Sometimes the word to fear most out of congress is “compromise”. Typically it means both parties load up a bill with massive amounts of spending while simultaneously preaching the need for deficit reduction.
Once again that is the unsustainable path down which we are headed now that Obama signals possible tax compromise.
On the heels of the U.S. Senate’s rejection of his tax-cut plan, President Obama has signaled he is willing to compromise, according to media reports Sunday.
The Senate on Saturday turned back bids by Democrats to permanently extend middle-class tax cuts enacted during the Bush administration, while ending the rate reductions for the wealthy. The Senate move had been expected.
Later Saturday, Obama called the votes “very disappointing” but told Democratic leaders he would be open to discussions on extending tax-cuts for the wealthy in return for concessions from Republicans, The Wall Street Journal reported.
Divide and Conquer Fails
I discussed this setup on November 30, in Critical Middle-Class Tax Cut Vote Coming Up: Will Democrats Divide and Conquer Strategy Work?
Divide and Conquer
The Democrat strategy is to divide and conquer. Dare the Republicans to veto middle-income tax cuts, while delaying votes on everything else.
With procedural issues in the Senate the overriding factor, the question comes down to which party would get most of the blame if nothing passes. Sadly, that’s what’s become of politics.
There are several of ways this could progress:
1. Congress passes a bloated, unaffordable bill with every favor either side wants
2. Nothing passes at all
3. Something in between.
Let’s assess the odds of each scenario.
The Bloated, Unaffordable Option
Senator Durbin may cave into Republican wishes as long as he gets everything he wants (earned-income tax credit, the childcare tax credit, the ‘Making Work Pay’ credit, and extension of unemployment benefits).
Should that happen, expect one hell of a bloated tax bill which would prove the Republicans are hypocrites about reducing the deficit. It would also test Obama’s mettle given that he has stated the country can’t afford to borrow $700 billion to extend lower tax rates for top earners.
Would the president then veto the legislation?
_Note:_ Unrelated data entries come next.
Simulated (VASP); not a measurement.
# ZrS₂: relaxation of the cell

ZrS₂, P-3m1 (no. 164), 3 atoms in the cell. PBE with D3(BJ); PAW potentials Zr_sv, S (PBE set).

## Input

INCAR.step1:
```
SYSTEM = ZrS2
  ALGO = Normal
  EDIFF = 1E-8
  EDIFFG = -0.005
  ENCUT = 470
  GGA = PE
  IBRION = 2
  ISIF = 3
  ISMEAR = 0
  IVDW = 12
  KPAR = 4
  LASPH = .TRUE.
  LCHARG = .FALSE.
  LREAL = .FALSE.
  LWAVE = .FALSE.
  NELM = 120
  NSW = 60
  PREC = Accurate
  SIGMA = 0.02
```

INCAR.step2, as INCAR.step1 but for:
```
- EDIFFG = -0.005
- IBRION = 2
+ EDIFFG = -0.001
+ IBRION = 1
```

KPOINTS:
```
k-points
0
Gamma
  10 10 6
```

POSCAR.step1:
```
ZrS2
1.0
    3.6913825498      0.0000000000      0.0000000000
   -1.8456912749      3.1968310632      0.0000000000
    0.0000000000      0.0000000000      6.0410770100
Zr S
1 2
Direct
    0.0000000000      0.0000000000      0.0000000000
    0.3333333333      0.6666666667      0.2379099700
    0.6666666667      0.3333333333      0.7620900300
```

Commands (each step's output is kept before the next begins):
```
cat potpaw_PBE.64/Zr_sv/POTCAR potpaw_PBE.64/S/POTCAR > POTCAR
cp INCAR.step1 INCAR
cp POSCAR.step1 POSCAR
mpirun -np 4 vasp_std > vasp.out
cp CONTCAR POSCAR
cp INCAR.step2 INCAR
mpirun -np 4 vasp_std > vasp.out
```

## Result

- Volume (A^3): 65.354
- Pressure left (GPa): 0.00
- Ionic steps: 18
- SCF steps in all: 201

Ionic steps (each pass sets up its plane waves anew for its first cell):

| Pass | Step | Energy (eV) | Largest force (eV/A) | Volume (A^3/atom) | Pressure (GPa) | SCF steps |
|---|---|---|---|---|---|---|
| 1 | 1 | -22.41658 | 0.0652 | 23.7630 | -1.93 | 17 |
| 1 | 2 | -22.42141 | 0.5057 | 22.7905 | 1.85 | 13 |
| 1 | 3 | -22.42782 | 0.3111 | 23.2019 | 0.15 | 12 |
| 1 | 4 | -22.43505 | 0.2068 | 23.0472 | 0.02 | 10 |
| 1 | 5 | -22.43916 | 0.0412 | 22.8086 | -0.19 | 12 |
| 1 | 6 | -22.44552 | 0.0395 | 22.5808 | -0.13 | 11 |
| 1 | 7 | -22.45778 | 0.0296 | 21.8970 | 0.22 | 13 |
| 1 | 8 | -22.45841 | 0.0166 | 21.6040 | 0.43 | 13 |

I doubt it, and that would make Obama a hypocrite for signing the bill and the Republicans hypocrites for passing it. Unfortunately, neither side really cares about the “hypocrites label” given that hypocrisy is an everyday occurrence in both parties.
Thus, I believe passage of a bloated bill that both sides agree we cannot afford is the most likely possibility. Assume something like a 45% chance.
The Nothing Passes Option
It is certainly possible that nothing gets passed because of Senate infighting. Should that prove to be the case, it would be a forerunner of something that is all but guaranteed to happen in the next Congress.
If “nothing passes” expect a huge jump in bankruptcies and foreclosures and the economy to veer back towards recession, with everyone pointing the finger at everyone else.
Also expect Bernanke to go ape-sheet in unpredictable ways.
Bear in mind a huge jump in bankruptcies and foreclosures may be coming anyway, but passing noting will provide the opportunity for more political finger-pointing.
I rate “nothing passes” as the least likely possibility with something like a 15% chance.
The In-Between Scenario
In-between covers so much ground that it’s hard to address every case. Should this happen, I would think it would be closer to the “one hell of a bloated bill” than not.
Congressional Meaning of Compromise
To congress, the word “compromise” does not mean giving up anything you want. Instead, it means giving the other guy something you do not want him to have, in return for a similar favor.
The process is much like asking a group of kids at a birthday party if they want cherry pie, chocolate cake, or fudge for desert and if there is no consensus winner, everyone gets a full slice of each, with chocolate chip cookies thrown in for good measure because that’s what cousin Susie likes. It’s irrelevant whether or not cousin Susie is even at the party.
Is it any wonder there is never any lasting progress on reducing the deficit?
Some Real Compromises
I would gladly trade extending unemployment benefits for a ground-breaking compromise such as scrapping Davis-Bacon or ending Collective Bargaining for public unions. Indeed, that kind of innovative compromise would have me singing hallelujah from the top of Sears Tower.
Much less enthusiastically, I would accept extending unemployment benefits if the compromise was to cut military spending to pay for it. However, a compromise to extend unemployment benefits for a doubling of reductions anywhere else would be a very good deal, although light-years away from the ground-breaking deal I mentioned above.
The same applies to extending the tax cuts for the wealthy. Fine, I am all in favor of extending tax cuts, but the Republicans should have to give up something they want to get it if they are serious about deficit reduction. Again, I would suggest a big enough reduction in military spending to cover it or better yet doubling a reduction in military spending to cover it.
There is amazingly fertile ground for real compromises. Unfortunately, another “green shoot” opportunity for genuine compromise is about to wither on the vine.
If this “compromise” farce passes as now expected, Obama and the Republicans are both hypocrites. So what else is new?